You might consider letting the fruit soak in anohter bottle for a few weeks, straining the fruit out of the rum and then adding the fruit-infused rum.

Edward Hamilton

Ministry of Rum.com

The Complete Guide to Rum

When I dream up a better job, I'll take it.

Posted

Dried fruit is an option which may or may not cause the liquid to become cloudy. A few years ago I was sent a sample of something that was going to be marketed to spice rum at home, but the dried fruit didn't do nearly as well as fresh fruit.

As for Zacapa, if they add anything, they won't admit it.

Edward Hamilton

Ministry of Rum.com

The Complete Guide to Rum

When I dream up a better job, I'll take it.

Posted
Dried fruit is an option which may or may not cause the liquid to become cloudy. A few years ago I was sent a sample of something that was going to be marketed to spice rum at home, but the dried fruit didn't do nearly as well as fresh fruit.

As for Zacapa, if they add anything, they won't admit it.

I've once added dried cranberry's to a simple white rum. Besides being very sweet, I liked the taste.

  • 1 year later...
Posted

I started to make my own spiced rums several years ago, after sampling a number of versions of "Spice" in Grenada. In an attempt to mimic some of their concoctions, I generally use a cheap 151 (

Some of the "spices" used downisland:

Cinnemon

Nutmeg

Vanilla

Rosemary

Ginger

Vanilla

Black pepper

Bay leaves

Bois Bande aka:Hardwood

"Sticks" in St. Lucia (I have no idea what they are - bought in market)
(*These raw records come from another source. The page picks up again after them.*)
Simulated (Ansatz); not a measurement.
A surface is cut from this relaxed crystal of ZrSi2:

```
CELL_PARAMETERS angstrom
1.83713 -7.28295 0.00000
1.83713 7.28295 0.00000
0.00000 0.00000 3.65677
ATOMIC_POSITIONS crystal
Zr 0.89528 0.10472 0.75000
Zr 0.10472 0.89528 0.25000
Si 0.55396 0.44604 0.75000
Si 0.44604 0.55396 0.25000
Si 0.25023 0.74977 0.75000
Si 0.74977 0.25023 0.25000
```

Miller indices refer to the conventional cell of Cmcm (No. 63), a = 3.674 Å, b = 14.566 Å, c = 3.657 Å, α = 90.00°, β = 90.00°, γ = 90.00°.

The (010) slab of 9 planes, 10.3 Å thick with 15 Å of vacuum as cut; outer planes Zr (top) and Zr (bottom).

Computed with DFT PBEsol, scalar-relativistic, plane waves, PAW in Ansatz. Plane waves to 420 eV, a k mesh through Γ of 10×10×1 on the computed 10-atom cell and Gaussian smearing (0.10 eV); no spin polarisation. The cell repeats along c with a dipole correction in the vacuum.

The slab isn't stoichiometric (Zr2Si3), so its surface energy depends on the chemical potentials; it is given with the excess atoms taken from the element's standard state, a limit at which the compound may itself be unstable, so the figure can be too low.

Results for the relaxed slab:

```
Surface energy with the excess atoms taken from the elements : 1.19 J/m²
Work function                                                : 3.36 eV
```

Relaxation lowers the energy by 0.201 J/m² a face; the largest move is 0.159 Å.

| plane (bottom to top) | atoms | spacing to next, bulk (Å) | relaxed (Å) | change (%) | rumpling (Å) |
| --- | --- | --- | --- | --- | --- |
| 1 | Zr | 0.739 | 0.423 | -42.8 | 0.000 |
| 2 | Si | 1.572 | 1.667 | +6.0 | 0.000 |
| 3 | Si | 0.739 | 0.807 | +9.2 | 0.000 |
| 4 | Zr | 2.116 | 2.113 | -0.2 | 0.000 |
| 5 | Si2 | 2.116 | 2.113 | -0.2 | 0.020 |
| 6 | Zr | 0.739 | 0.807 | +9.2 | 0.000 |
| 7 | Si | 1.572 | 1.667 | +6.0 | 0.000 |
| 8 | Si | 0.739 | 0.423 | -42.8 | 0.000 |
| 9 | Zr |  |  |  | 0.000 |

Tanka beans - substitute for vanilla

Cloves

Ganja

Extremely large millipedes

I've also tried a few "homegrown" ingredients (small batches at first):

Beechwood - nice

Oregon grapes - too bitter for me

Sasafrass - can you say "root beer rum" - UGH!

Posted

what spice does that horrible Captain Morgan stuff taste like? I've never been able to make myself try it--but my stepsons and nephews love it--it would be fun to make them their own Captain for Christmas.

Zoe

Posted
what spice does that horrible Captain Morgan stuff taste like?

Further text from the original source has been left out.